This lesson explores how maps have been used in navigation. Travelers collected observations to keep track of their positions and plotted this information on maps. Navigators and mapmakers devised maps for different needs, translating the three-dimensional globe onto flat maps, sometimes inventing projections with special characteristics.

Make a Mercator Projection has students make a close approximation of the most common projection in use today. In the Wake of Lewis and Clark has students trace the route of this expedition and plan a trip that follows a part of this route.


Glossary

None.


Answers to questions

Make a Mercator Projection
Procedure 14 The outlining of continents need be only as detailed as required to use the map for plotting a few routes. Columbus' route should go from south-western Spain to San Salvador in the Caribbean; that is, from latitude 37°N, longitude 7° W, to latitude 24° N, longitude 74°30'. From your hometown, plot a route to any point on the western coast of Africa. From Kuwait, plot an ocean route to Tokyo. You cannot plot polar explorations because polar areas are not shown on this projection.
Extension 1 To compare properties of projections, collect several maps and look on each for the name of the projection, usually in the lower right or left corner. Different publishers may prefer different projections.

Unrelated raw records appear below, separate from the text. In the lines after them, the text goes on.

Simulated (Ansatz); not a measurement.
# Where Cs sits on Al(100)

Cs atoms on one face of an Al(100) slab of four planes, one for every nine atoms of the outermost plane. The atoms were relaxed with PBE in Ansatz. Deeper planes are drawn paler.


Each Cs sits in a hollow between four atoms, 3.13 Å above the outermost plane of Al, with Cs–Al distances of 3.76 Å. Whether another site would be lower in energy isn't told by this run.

In Wake of Lewis and Clark
Procedure 3 To estimate how far students might be able to travel in a week, they must decide on a type of boat, estimate its speed and the number of hours a day they will travel. Obstacles include dams, other structures, and river traffic. Supplies can be purchased en route or cached ahead of time. Have students compare their lists of supplies with the list from Lewis and Clark's journal.

Responsibilities in the group might include leading, navigating, handing food, handling finances, keeping written records, taking photographs, conducting scientific investigations, etc. Costs might be paid by travelers themselves and their families or by a sponsoring organization that might want to dictate part of the purpose of the trip. Students might accomplish a variety of goals: documenting conditions along the route, following the route and schedule of the original explores as closely as possible, checking the explorers' celestial observations using today's tools, etc.